Political chaos followed the death of Oliver Cromwell in September 1658. His successor as Lord Protector, his son Richard, was not able to manage the Parliament he summoned in January 1659 or the Army leaders on whose support he relied. He was forced to resign, and thereby to abolish the Protectorate and hand power to the remnants of the old Rump, in May 1659.
During the months after his resignation, the Army and the Rump competed with each other for authority in a bewildering succession of failed regimes as political order broke down.
People had had enough of military rule, and were calling either for the reinstatement of the Long Parliament or fresh elections for a new Parliament.

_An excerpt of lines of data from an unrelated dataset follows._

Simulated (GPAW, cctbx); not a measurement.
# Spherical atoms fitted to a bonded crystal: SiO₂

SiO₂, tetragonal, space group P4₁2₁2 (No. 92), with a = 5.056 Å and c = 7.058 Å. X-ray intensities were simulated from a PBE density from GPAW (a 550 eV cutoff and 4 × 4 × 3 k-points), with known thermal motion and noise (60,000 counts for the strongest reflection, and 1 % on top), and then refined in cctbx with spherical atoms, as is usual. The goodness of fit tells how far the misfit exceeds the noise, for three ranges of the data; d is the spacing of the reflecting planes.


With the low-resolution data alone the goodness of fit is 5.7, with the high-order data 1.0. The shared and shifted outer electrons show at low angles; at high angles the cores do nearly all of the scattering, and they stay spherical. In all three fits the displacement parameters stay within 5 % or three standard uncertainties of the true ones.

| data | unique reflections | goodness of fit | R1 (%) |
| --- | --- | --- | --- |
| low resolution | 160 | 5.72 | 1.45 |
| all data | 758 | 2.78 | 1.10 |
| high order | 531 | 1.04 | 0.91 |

Both were achieved after the army general George Monck entered London with his troops in February 1660, and secured the readmission to the Rump of those Members secluded at Pride's Purge.
These largely conservative or moderate Members dissolved the Long Parliament on 16 March 1660 and called for new elections for an assembly to decide the fate of the nation.
The Restoration of the monarchy
After years of failed political experiments, most people turned with relief to the old ideas of what constituted a proper Parliament and government.
The assembly elected in March 1660 consisted of both a House of Commons and a House of Lords and was called the Convention, and not a Parliament. This was because it had not been summoned by the head of the parliamentary trinity, the hereditary monarch.
The assurances of Charles II, the late king's exiled heir, that he would submit any settlement to the decision of Parliament, convinced the political nation in May 1660 to invite Charles II to return to claim his father's throne.
Many people hoped, particularly in the early years of the Restoration, that government could function with the same structures and attitudes as it had done before 1641. However, memories ran deep and the Parliaments of Charles II and his brother James were soon to be as turbulent as those of their father.